Path: news.mathworks.com!newsfeed-00.mathworks.com!newsfeed2.dallas1.level3.net!news.level3.com!postnews.google.com!news2.google.com!npeer02.iad.highwinds-media.com!news.highwinds-media.com!feed-me.highwinds-media.com!post02.iad.highwinds-media.com!newsfe09.iad.POSTED!7564ea0f!not-for-mail
From: Walter Roberson <roberson@hushmail.com>
Organization: Canada Eat The Cookie Foundation
User-Agent: Thunderbird 2.0.0.16 (Windows/20080708)
MIME-Version: 1.0
Newsgroups: comp.soft-sys.matlab
Subject: Re: Fastest way to get the number of lines
References: <g8v5cv$1us$1@fred.mathworks.com> <Z8Gsk.114613$nD.80388@pd7urf1no> <g9037b$efl$1@fred.mathworks.com> <g90jtn$p9g$1@z-news.pwr.wroc.pl> <gap9vn$jqf$1@fred.mathworks.com> <cfWzk.11670$rV4.5062@newsfe03.iad> <gar8vq$aiu$1@fred.mathworks.com>
In-Reply-To: <gar8vq$aiu$1@fred.mathworks.com>
Content-Type: text/plain; charset=ISO-8859-1; format=flowed
Content-Transfer-Encoding: 7bit
Lines: 35
Message-ID: <plyAk.10596$Il.10480@newsfe09.iad>
NNTP-Posting-Host: 24.79.146.116
X-Complaints-To: internet.abuse@sjrb.ca
X-Trace: newsfe09.iad 1221767637 24.79.146.116 (Thu, 18 Sep 2008 19:53:57 UTC)
NNTP-Posting-Date: Thu, 18 Sep 2008 19:53:57 UTC
Date: Thu, 18 Sep 2008 14:54:08 -0500
Xref: news.mathworks.com comp.soft-sys.matlab:490823


Pete sherer wrote:

> I am sorry for not putting the request all at once.  Would it be possible
> to match 2 or more numbers?  Like I would like to find the rows with the
> first column matching 2 and 678 numbers.  
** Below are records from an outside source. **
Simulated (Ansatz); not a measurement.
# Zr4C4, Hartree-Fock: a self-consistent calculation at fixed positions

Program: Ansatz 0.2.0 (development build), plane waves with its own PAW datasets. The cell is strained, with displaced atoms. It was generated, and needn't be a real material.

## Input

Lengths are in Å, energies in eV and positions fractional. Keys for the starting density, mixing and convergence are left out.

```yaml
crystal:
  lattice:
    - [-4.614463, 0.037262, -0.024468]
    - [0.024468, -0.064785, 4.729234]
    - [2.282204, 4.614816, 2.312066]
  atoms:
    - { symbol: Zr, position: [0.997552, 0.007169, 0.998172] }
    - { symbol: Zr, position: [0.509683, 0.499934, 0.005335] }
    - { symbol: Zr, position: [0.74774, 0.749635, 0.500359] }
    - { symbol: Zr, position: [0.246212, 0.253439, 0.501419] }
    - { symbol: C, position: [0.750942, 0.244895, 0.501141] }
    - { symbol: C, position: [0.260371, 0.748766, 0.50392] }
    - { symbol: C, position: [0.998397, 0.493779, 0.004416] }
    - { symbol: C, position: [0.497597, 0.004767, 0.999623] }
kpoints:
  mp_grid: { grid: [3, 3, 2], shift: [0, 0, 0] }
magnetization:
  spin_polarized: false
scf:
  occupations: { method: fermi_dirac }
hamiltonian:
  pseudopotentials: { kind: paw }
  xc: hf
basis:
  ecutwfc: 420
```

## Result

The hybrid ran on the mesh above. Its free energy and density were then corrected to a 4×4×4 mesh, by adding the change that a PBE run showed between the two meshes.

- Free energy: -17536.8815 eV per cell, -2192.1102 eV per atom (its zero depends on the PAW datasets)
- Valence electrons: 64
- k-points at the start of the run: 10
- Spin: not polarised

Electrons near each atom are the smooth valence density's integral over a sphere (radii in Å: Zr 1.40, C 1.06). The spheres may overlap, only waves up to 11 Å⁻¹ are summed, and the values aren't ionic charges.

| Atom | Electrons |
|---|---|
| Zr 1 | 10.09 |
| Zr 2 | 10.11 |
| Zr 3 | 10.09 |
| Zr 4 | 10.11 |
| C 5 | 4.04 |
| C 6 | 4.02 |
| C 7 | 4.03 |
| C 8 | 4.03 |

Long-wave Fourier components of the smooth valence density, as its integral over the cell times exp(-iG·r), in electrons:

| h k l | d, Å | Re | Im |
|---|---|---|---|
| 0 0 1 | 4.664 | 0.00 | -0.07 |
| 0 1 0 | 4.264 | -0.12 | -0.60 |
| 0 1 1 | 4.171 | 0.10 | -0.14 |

> I can simply call the program twice, but for a huge file size, I think it's
> probably faster to do it inside the perl.

In findvallines.pl put these two lines:

$fn = pop @ARGV; $" = '|'; $targetpat = qr/^(?:@ARGV),/o; @ARGV = ($fn);
while (<>) { /$targetpat/ && do { print $.,"\n" } }


Example invocation:

>> linenum = str2num( perl('findvalline.pl', '23', '678', 'XYZ.csv') )

linenum =

     2
     4


If you wanted niceties such as printing out which of the lines matched what, you
should have specified.

Note that this code could be improved, because it no longer stops when it finds
a match. It doesn't even stop when it has found as many matches as there were
original numbers. (You didn't promise that all of the lines started with unique
values.) If the first column is unique, then stopping upon the last match would
be reasonably fast; if the first column is not unique but you only want to
report the first matching line for each pattern, then the code would have
to be more complicated and would slow down.